Make sure the periodic backup job always runs before the restore job during the day.

Options related to S3 storage

The following parameters will be pre-populated if the tutor-contrib-s3 plugin is enabled in your Tutor deployment. If you don't have that plugin enabled, or you prefer to use a different S3 service or setting for your backup storage, change these configuration parameters:

  • BACKUP_S3_HOST (default: None) - set only if using any other service than AWS S3
  • BACKUP_S3_PORT (default: None) - set only if using any other service than AWS S3
  • BACKUP_S3_REGION (default: "")
  • BACKUP_S3_SIGNATURE_VERSION (default: "s3v4")
  • BACKUP_S3_ADDRESSING_STYLE (default: "auto")
  • BACKUP_S3_USE_SSL (default: true)
  • BACKUP_S3_ACCESS_KEY (default: "{{ OPENEDX_AWS_ACCESS_KEY }}")
  • BACKUP_S3_SECRET_ACCESS_KEY (default: "{{ OPENEDX_AWS_SECRET_ACCESS_KEY }}")
  • BACKUP_S3_BUCKET_NAME (default: "backups")

These values can be modified with tutor config save --set PARAM_NAME=VALUE commands.

Depending on the nature and configuration of your S3-compatible service, some of these values may be required to set.

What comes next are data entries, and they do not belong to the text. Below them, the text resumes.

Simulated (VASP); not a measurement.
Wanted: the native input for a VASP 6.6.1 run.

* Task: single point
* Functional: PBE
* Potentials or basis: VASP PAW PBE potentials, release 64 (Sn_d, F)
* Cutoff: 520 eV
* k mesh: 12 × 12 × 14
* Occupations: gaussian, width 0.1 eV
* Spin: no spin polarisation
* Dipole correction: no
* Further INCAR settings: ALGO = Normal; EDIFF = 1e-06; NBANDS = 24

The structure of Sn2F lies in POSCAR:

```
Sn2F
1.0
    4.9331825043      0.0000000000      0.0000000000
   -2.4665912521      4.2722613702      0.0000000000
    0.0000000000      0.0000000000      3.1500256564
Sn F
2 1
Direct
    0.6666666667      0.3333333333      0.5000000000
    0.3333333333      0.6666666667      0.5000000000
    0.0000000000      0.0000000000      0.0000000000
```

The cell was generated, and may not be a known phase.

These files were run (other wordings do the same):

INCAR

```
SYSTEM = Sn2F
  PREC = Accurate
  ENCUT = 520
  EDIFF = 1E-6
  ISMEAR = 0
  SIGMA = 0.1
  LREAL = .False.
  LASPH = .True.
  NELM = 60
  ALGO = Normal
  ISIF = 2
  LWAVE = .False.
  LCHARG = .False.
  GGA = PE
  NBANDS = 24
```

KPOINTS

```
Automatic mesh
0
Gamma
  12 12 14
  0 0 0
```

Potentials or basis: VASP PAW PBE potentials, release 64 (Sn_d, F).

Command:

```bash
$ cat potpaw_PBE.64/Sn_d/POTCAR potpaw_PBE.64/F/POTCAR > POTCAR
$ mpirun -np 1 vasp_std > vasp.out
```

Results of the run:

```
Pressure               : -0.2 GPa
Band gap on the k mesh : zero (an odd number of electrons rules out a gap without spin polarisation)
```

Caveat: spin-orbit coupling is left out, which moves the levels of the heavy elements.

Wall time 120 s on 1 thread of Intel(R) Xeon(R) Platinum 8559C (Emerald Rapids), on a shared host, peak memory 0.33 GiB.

  • If using AWS S3, you will need to set BACKUP_S3_REGION to a non-empty value. And make sure BACKUP_S3_ADDRESSING_STYLE is set to "auto".
  • If you want to use an alternative S3-compatible service, you need to set the BACKUP_S3_HOST and BACKUP_S3_PORT parameters.
  • For a Ceph Object Gateway that doesn’t set rgw_dns_name, you will need BACKUP_S3_ADDRESSING_STYLE: path.
  • When dealing with very large databases, restoring MongoDB may consume more memory than available and the process may break. In this situation, you can set BACKUP_MONGORESTORE_ADDITIONAL_OPTIONS to -j 1 to limit the number of collections that are restored in parallel in order to save memory.

Selecting databases to backup

By default, all MySQL and MongoDB databases will be included in the backup. This is the desired behavior in most cases.

However, in some situations it may be necessary to explicitly choose which databases must be included in the backup. For example, when the same database cluster is used for other purposes and holds logical databases for other services, you might not want to backup all databases. In addition, if you are using a cloud provider database as a service, the cluster may include internal databases that the LMS user might not be allowed to access, thus throwing an error during the backup process.3

In such cases, you can specify the MySQL databases you would like to back up, using the BACKUP_MYSQL_DATABASES option. This option takes a list of strings with the names of the databases, such as:

BACKUP_MYSQL_DATABASES:
  - openedx
  - notes
  - ecommerce
  - discovery

Remember to include all databases used by edx-platform, as well as those created by any plugins installed.

You may or may not choose to include the internal mysql database in this list. If you have made sure that all your database users and privileges are managed by Tutor (as you should), and none have been created manually, then it should be safe to not include mysql in the BACKUP_MYSQL_DATABASES list. However, if you omit BACKUP_MYSQL_DATABASES from your configuration altogether, then the plugin does include the mysql database in the backup.

For MongoDB databases, the corresponding configuration option is:

BACKUP_MONGODB_DATABASES:
  - openedx
  - cs_comments_service

If your MongoDB instance uses an authentication database name other than admin, make sure you provide that with BACKUP_MONGODB_AUTHENTICATION_DATABASE.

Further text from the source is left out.